The Executive has turned down a request to use the Students' Association as a sub-agent for an insurance company. The scheme was proposed by a Life Insurance salesman who offered part of his commission on all business signed up as a result of publicity generated by the Students' Association.

It was felt that the Students' Association should not favour one insurance company against another, and that the company concerned was not necessarily the best insurance company for the type of insurance it was offering.

Some members of the Executive felt that many students could not afford to invest heavily in life insurance, but said they may be prepared to support any scheme involving other forms of insurance, such as fire or household insurance.

A Series of lectures is to he sponsored by the Students' Association during late March and early April. The overall subject is ''Implications of Political and Economic Union between New Zealand and Australia."

It is anticipated that the series will prove very popular, particularly with the recent resurgence of interest in trans-Tasman unity.

"We hope that this will be the forerunner of a series of annual Association-sponsored autumn lectures on topics of national interest," a Students' Association spokesman told Salient.

The lectures are to be supplemented and later published in book form.

At a meeting of the Executive last year, it was agreed that £100 of Association money be paid into the Coffee Bar account. The then Treasurer, Tony Ashenden, remarked in moving the motion that Nick Bullock (whose House Committee controls the Coffee Bar) did not consider the payment desirable.

When asked if the payment indicated a loss on coffee bar operations. President Tom Robins told Salient that the payment was merely a loan.

He explained that a heavy capital expenditure had been incurred in setting up the coffee bar, and that under normal accounting procedure, this would have been written on over five years.

"Instead," he continued, "we wrote off the capital expenditure over one year, except for the £100 covered by the loan."

It is understood that, given normal operating conditions, the coffee bar will be debt-free well before the end of 1965.

Returning Officer at past elections, Trevor Crawford makes several recommendations in his report to Executive on the conduct of the elections. He notes that constitutional provisions for the withdrawal of nominations are vague and proposes an amendment regulating these.

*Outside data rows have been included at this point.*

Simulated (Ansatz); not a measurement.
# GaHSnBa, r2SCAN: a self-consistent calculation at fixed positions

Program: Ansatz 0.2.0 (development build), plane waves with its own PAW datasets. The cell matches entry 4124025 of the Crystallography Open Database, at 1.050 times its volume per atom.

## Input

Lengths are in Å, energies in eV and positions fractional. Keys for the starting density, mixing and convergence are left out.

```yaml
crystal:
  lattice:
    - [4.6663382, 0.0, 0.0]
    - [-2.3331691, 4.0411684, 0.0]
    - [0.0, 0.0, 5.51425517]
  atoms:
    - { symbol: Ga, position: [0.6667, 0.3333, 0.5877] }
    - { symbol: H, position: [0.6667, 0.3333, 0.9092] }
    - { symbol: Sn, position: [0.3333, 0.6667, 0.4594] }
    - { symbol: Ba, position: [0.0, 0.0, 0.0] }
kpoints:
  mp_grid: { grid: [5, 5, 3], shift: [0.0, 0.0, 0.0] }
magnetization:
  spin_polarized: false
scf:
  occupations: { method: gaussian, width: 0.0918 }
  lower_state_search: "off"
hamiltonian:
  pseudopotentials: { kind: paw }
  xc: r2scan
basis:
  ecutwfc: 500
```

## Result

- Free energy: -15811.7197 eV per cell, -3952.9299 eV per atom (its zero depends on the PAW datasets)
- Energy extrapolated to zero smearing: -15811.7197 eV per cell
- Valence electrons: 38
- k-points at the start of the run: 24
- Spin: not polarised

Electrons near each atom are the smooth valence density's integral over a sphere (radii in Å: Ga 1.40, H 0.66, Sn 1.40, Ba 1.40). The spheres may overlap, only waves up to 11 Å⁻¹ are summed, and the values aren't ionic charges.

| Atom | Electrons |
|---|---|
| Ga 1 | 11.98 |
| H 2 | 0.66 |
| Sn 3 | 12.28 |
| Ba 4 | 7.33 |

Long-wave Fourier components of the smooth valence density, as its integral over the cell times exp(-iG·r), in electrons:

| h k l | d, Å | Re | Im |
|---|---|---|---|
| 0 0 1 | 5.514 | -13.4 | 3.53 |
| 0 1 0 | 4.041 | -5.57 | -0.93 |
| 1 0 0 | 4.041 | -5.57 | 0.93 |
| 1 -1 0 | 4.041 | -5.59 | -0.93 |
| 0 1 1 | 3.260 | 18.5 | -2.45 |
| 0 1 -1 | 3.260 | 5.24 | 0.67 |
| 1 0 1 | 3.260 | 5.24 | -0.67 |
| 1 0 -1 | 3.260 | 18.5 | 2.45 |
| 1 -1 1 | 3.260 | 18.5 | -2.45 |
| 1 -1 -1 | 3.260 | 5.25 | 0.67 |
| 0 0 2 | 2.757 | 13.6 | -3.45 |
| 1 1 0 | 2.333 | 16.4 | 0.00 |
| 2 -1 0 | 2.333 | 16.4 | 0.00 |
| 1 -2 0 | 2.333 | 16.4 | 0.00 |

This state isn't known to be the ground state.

His report deals at some length with the contentious issue of placing a voter's number on the back of his ballot. While this is a practice followed in the New Zealand general elections, it has proved unpopular with students because it could permit voting to be traced back. While this is not likely to occur, and while numbering of ballot papers is essential to permit invalid papers to be withdrawn (particularly in cases of double voting), it is at present easily possible for scrutineers or others to find the identity of voters who vote facetiously.

Facetious voting, incidently, added interest to vote counting in both elections last year. In the presidential election three "write-in" votes for president occurred—one each for management secretary Ian Boyd, Extravaganza script-writer David Flude, and then returning officer Tony Haas. In the second election one voter was found to have issued a rather irrelevant, and unprintable, instruction to the scrutineers instead of voting!

Trevor Crawford proposes that the voting papers be printed with a number and that this number be written against the voter's name on the roll This would make it just as easy to withdraw votes in cases of double voting (there were nine apparent cases of this in the last elections) without making it easily possible to trace back a voter from a particular ballot paper.

"I'm disgusted with the attitude of students, especially female students, towards sports," Capping controller Dennis Paxie exclaimed at a recent executive meeting. He had heard Murray Boldt's report on Tournament and had Salient's tournament report spread before him.

Other executive members burst into laughter at the ambiguity. This forced Paxie to rephrase his complaint, directed at the performance of women students at Tournament.

Publications Officer, Chris Robertson asked Paxie whether he would be in favour of the introduction of a Women's Drinking Horn. "Yes, yes I am" proclaimed Paxie, but the comment was lost as executive moved to next business.